Monday, November 10, 2025

'Dreaming Against the World'

 From Mark Judge at Hot Air:

As I have been outlining on Hot Air, we’re planning an Anti-Communist Film Festival in 2026. One of the communist disasters we will be discussing is China’s Cultural Revolution. We would like to show the short documentary Dreaming Against the World. It depicts the life of Mu Xin (1927-2011), a brilliant yet largely forgotten artist of the 20th century. Xin was imprisoned during China’s Cultural Revolution, Mu Xin risked his life to write and paint. Dreaming Against the World tells his story. The documentary portrait filmed on location in China and New York by filmmakers Tim Sternberg and Francisco Bello has been nominated for Academy Awards. 

Taking place from 1966-1976, the Cultural Revolution was the doing of China’s “Great Helmsman,” Mao Zedong (1893-1976), the chairman of the Chinese Communist Party. After the failure of Mao’s economic Great Leap Forward, a program of agricultural collectivization that resulted in tens of millions of deaths, Mao saw the Cultural Revolution as a way to finally set things right. As Whittaker Chambers knew, communists always need a “totalizing solution” to the pain of life. “Our objective is to struggle against and crush those persons in authority who are taking the capitalist road ... so as to facilitate the consolidation and development of the socialist system,” Mao said in his “Sixteen Points” declaration of 1966.
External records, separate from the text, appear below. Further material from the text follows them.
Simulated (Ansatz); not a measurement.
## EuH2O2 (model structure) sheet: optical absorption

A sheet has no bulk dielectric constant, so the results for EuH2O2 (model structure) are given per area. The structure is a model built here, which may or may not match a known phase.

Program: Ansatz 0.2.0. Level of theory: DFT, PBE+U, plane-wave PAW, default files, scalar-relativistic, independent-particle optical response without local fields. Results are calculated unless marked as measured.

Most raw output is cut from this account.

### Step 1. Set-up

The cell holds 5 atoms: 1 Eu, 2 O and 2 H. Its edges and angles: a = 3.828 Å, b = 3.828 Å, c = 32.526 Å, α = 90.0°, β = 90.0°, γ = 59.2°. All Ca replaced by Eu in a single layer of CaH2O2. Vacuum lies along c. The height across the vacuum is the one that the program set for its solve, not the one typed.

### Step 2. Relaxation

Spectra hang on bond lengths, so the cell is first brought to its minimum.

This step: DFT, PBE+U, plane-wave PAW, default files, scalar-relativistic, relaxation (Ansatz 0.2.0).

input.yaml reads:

    In his book The People’s Revolution: A Cultural History (2016), China expert Frank Dikötter observes that Mao hoped his movement would make China the pinnacle of the socialist universe and make him “the man who leads planet Earth into communism.” When Soviet leader Nikita Khrushchev denounced Stalin in 1956, Mao took that as a sign of weakness on the part of Khrushchev, a weakness to be exploited by Mao, who saw a clear path to surpassing Stalin himself in greatness. Toward this end, he launched the Cultural Revolution. A flyer from the time outlines the plan:

The whole party must follow Comrade Mao Zedong’s instructions, hold high the great banner of the proletarian Cultural Revolution, thoroughly expose the reactionary bourgeois stand of those so called ‘academic authorities’ who oppose the party and socialism, thoroughly criticize and repudiate the reactionary bourgeois ideas in the sphere of academic work, education, journalism, literature, art and publishing, and seize the leadership in these cultural spheres.